It's the same benefit as knowing how to build a house helps an architect. Understanding the medium one is working with is a good skill to have.
An architect that only knows how to use the pen can still be a good architect, but one that also knows how to pick up a hammer tends to have better insight into the types of building solutions one can come up with.
From my own experience, knowing JS has allows us to call out bad vendors who lacked basic UI skills and would claim "That can't be done". We'd just then build the UI ourselves and send it over, leaving them no room to wiggle out of their inabilities.
It also has allowed me to design in code, which is a boon to our IAs and others on the team. We can work much more iteratively. They tweak their wireframes, I tweak the code, and we can go back and forth quickly.
Finally, I think knowing how to build something helps you as a UXer to understand all the individual points of interaction that have to be thought about. I find that it's common for UX people with no code skills to create wireframes that make a lot of sense on paper, but are missing at least half of the interaction specifications required to actually build it.
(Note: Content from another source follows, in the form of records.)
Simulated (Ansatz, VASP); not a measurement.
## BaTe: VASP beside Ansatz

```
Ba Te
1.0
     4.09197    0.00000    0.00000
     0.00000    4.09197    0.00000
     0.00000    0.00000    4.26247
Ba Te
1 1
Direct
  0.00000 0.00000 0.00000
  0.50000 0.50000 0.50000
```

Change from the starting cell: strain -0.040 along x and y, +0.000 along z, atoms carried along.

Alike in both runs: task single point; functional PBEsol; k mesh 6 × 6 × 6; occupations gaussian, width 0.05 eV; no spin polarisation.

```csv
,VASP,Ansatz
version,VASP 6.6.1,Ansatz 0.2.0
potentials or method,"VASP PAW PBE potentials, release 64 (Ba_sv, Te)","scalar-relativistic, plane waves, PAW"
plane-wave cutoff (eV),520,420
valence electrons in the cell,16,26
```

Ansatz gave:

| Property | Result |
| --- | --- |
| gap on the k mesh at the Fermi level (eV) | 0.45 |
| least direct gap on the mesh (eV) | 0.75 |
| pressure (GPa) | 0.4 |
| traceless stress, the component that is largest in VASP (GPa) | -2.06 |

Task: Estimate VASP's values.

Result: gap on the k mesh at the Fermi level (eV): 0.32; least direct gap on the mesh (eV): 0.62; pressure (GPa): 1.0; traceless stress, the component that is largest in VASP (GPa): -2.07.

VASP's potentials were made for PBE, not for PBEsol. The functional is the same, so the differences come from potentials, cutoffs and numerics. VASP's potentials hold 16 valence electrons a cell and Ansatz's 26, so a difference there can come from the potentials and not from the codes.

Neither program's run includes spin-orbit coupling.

As for jQuery vs. JS, jQuery is JS--just faster to write. I say learn jQuery and as you learn it, you'll find that you're learning a lot about how JS works as well.
If you were thinking about dedicating some significant time to learning JS, I would weigh it up against your other skillsets. For example spending more time learning about User Research may provide more bang for your buck in terms of future UX jobs.
When you are holding a hammer, everything looks like a nail.
Another way to work is to create mockups, using tools like balsamiq. This is typically used for web applications, when the interactions are being fleshed out. Again, the whole balsamiq design will have to manually ported to code. And once implemented, will again require review.
If you have the time to learn it, it would totally be worth it to a UX designer. You will be able to show actual functionality to your coworkers, and definitely impress people who aren't familiar with frameworks.
Others have answered that you can build what you design - or at least that it is one route to doing this.
As many have pointed out, it helps you build your design.
I'd like to enforce that you should be able to build your design. When I make a carousel or other thing in JS/jQuery, what really matters is how fast it rotates, which direction, how many images, if it should fade, etc. Usually those are just parameters and I prefer the person with the idea play with those parameters until perfected rather than me the programmer.
This is the same in the games industry. The game designer should know enough code to tweak parameters. I.e. coder creates jump-function, designer tweaks how high and how fast. Etc.
Also, instead of putting your time into explaining what and how you want it - you can just do it (or at least a prototype of it).